Celebrating prominent Black leaders: Undine Smith Moore shares music with the world

Undine Smith Moore was an American composer and educator born in 1904. Throughout her teaching career, Moore strove to give Black composers, musicians and students the opportunity and recognition they deserved.

Through my participation in choral ensembles, I’ve had the opportunity to sing several of Moore’s choral arrangements, including “We Shall Walk Through the Valley” and “I Would Be True”. While I recognized the pieces as beautiful compositions, I had never considered just how challenging it would have been for Moore to bring them into the world.

Moore began composing at Fisk University in Nashville, Tennessee, where she studied piano. It was here that she became the first Fisk student to ever receive a scholarship from the Juilliard School of Music. She continued her education at Columbia University, earning a master of arts in teaching.

Moore taught music theory and composition at Virginia State College, where she co-founded and co-directed the school’s Black Music Center, which encouraged the study and performance of music by Black artists and composers.

Moore wrote over 100 musical works, writing pieces for piano, choral and various instrumental settings. Moore’s work was heavily influenced by her own culture and experiences. In many of her compositions, she included the African American melodies and spirituals that she learned from her parents.

Moore also composed her own arrangements of many existing spirituals, including “We Shall Walk Through the Valley” and “Daniel, Daniel, Servant of the Lord.”

Moore was also influenced by the injustices Black Americans faced during her lifetime. One of Moore’s more notable works is a choral and orchestral oratorio called “Scenes from the Life of a Martyr,” dedicated to Martin Luther King Jr. The work was nominated for a Pulitzer Prize in 1981.

Throughout her career, Moore received many awards recognizing her work and achievement, including the Virginia Governor’s Award in the Arts in 1985 and the National Association of Negro Musicians Distinguished Achievement Award in 1975. In 1977, Moore was also named music laureate for the state of Virginia.

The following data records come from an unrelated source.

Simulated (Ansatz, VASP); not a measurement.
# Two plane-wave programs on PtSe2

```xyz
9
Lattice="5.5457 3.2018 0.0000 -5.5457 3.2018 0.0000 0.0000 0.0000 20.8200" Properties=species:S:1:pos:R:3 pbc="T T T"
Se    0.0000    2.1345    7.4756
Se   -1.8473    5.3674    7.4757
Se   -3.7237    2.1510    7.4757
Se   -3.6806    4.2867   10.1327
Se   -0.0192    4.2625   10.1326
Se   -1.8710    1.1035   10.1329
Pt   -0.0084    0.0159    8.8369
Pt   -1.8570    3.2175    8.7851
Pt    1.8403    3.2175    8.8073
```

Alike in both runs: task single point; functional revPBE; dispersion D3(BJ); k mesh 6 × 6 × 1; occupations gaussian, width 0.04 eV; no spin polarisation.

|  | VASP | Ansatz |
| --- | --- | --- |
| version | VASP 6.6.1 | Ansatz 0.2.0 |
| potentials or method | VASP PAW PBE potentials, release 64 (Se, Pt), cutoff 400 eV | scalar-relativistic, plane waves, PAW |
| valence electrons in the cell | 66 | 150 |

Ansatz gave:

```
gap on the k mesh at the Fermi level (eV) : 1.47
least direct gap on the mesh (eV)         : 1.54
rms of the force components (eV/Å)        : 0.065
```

Although only a fraction of her compositions were published during her life, Moore created a legacy through both her music and teaching. She created and spread art at a time when it was nearly impossible for Black women to do so and inspired others to follow in her footsteps.

Learning about Moore’s life and career has made me realize how truly lucky I am to be able to sing her arrangements. Had she not chosen to overcome the challenges facing Black women, no one would be able to experience the beauty of her music the way we can today.